Thursday, 16 December 2021

Saxon Shore 5 : “I Saw Three Ships. . . . .”

 


"What will become of us?" Snowman titters nervously, hand on chin. Staring up at the sheer stone walls, of Chatham’s Dock Basin Number Two. Borne into the water unceremoniously, from a back garden grotto, by the force of storm Barra.
"We’ll be all right," guffaws Santa, in his booming 'ho-ho-ho' voice. "Let's swim over there ." He gestures firmly, with a raised left arm, as a swirl of current carries them down the dock . "I can see the children on the quayside . They’ve come to carry us home for Christmas.” 
 

Reassured, that a rescue is safely underway, I climb into the car. Venturing further from home than normal, for my Saxon Shore walk. Two hours later arriving in Suffolk. At Shotley Point, where the cocoa coloured waters of the Orwell and Stour meet. It is still hang-on-to-your-hat windy.


A bluff bowed Fisher Freeward 25 motor sailer, heels to the aftermath of the gale. Butting seaward through the chop. Over on the Felixstowe quayside, two diminutive tugs battle the breeze, to wrestle a world girdling behemoth in, beneath the waiting cranes.

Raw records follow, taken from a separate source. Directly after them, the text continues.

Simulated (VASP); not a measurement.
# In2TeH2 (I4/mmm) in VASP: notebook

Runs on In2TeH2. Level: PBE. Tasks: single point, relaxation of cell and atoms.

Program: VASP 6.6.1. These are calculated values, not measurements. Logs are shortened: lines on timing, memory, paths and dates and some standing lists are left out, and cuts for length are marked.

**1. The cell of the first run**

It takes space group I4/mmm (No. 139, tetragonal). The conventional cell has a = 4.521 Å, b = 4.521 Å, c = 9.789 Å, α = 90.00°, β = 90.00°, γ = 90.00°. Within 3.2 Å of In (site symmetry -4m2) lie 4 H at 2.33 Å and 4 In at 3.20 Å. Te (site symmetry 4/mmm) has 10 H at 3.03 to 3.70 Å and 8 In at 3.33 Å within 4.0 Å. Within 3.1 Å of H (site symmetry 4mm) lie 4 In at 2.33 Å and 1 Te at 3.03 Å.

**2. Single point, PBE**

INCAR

Containers, filled with Christmas gifts from the East, are piled high on her decks. Adding to the windage of her salt stained hull. Deftly, the tugs tuck the giant ship between two others of her, ocean wandering, kind.

Ahead, an Evergreen-line ship, a sister to the ill-fated, Suez-Canal-blocking Ever Given, is already safely alongside. Whilst a gleaming red lightship, freshly repainted, and ready to be towed back to her station, swings at a mid river mooring. Marking the turn of the tide.


On the Harwich shore, Patricia, the Trinity House maintenance vessel, is moored beneath the spire of the cathedral. Distinctive 'lobster claw' derrick poised, above the refurbished yellow spar buoy, which is secured in her waist. Ready to place it precisely, at its charted co ordinates, once back on station.


The winter wind is keen. It funnels up the river Orwell. I think better of my plan to walk along its shore, to Pin Mill. Instead setting out, along a wooded path, on the more sheltered banks of the river Stour. Heading into Constable country.


Gulls ride the buffeting updraughts, at the water’s edge. Soaring and circling. The roar of the wind fills my ears. The tide is falling. Allowing me to drop down onto the foreshore. Following it deep into Edwarton Bay.


I round a corner. Before me, is a mass gathering of wigeon. Some swimming busily in the rills. Others dozing, heads cradled in their wing feathers. Warming in the midday sun. . . .


. . . . . their distinctive pale forehead blazes on display. I settle above the wild duck, seated on the sea wall, in the shelter of the windbreak woodland. Drinking a flask of coffee and eating a fruity wedge of Christmas cake; thickly marzipanned and richly fragrant with brandy.  Listening to the piping of animated avian conversation; and to the carefree, rippling, chuckle of the ebbing river.